Nearing its halfway mark, 2019 is on track for record penalty amounts under the Foreign Corrupt Practices Act, a trend that should worry multinational corporations navigating compliance challenges both stateside and abroad.
Last year, more than a dozen companies paid out $2.89 billion to settle cases initiated under FCPA, noted Risk Advisory in its annual Corruption Challenges Index survey.
While first quarter 2019 FCPA enforcement actions were up slightly from the same period last year, the penalty amounts showed a dramatic upward shift.
“In the first quarter of 2019 alone, the Securities and Exchange Commission and Department of Justice racked up more than $1.1 billion in total corporate penalties and disgorgement,” Steptoe & Johnson attorneys Lucinda Low, Brittany Prelogar, and John London told Bloomberg Law.
Meanwhile, both enforcement agencies have resolved FCPA-related cases — some in parallel, others singularly — against four corporations and eight individuals.
This is slightly ahead of the number of actions concluded as of the end of the first quarter of 2018, noted Steptoe’s lawyers. As in 2018, the largest number of corporate actions pursued by DOJ were payments to secure contracts from foreign governments.
In individual prosecutions, the agency is tracking money laundering, as well as conspiracy to commit money laundering, to implicate subjects, such as foreign government officials, who do not fall under FCPA enforcement, according to Bloomberg Law.
The widening reach of FCPA and other corruption charges suggests businesses cannot simply stay compliant through internal measures, experts add.
“One of the most important things to remember is that the threat often sits outside your business,” said Chris Rowley, head of business intelligence and investigations at Risk Advisory. “In our global economy, international companies are increasingly reliant on complicated international supply chains. Understanding who your third parties are — and how they do business — really is critical.”

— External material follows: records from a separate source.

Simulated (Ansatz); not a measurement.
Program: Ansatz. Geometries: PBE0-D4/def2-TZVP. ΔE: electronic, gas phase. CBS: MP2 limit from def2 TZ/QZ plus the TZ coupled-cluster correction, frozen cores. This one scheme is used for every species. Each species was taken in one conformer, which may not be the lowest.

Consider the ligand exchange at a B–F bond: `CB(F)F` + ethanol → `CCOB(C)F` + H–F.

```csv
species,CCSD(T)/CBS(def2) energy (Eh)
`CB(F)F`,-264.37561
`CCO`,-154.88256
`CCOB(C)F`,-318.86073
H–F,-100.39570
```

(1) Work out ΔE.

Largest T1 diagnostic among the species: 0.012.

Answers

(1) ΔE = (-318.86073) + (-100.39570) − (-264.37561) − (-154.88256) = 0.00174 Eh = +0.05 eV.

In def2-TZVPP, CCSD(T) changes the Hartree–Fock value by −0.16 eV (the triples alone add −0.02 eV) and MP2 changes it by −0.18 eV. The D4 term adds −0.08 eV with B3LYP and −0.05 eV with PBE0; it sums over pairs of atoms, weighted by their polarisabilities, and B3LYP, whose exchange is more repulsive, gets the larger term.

Companies face a growing spectrum of scrutiny. The SEC’s Division of Enforcement is tapping into social media to amplify its enforcement actions. The agency has started using #SEC and other hashtags to publicize enforcement actions to a wider audience, noted Kurt Wolfe, a member of Troutman Sanders’ white collar and government investigations team.
This larger platform holds far-reaching implications, he added.
“Defendants and their counsel must operate under a new set of assumptions about how well-contained an [SEC] press release will be,” Wolfe said. “Combine a provocative caption with a popular hashtag, and the SEC can exponentially increase its Twitter impressions and click-through rate, thereby amplifying the publicity — and public consciousness — of an enforcement action.”
As FCPA penalty amounts break new records, agencies are pursuing varying enforcement approaches. While the SEC hasn’t brought any stand-alone corporate actions this year, the DOJ is doubling down.
“Beyond the numbers,” Steptoe’s attorneys said, “the DOJ continues to emphasize big-ticket corporate settlements and individual prosecutions.”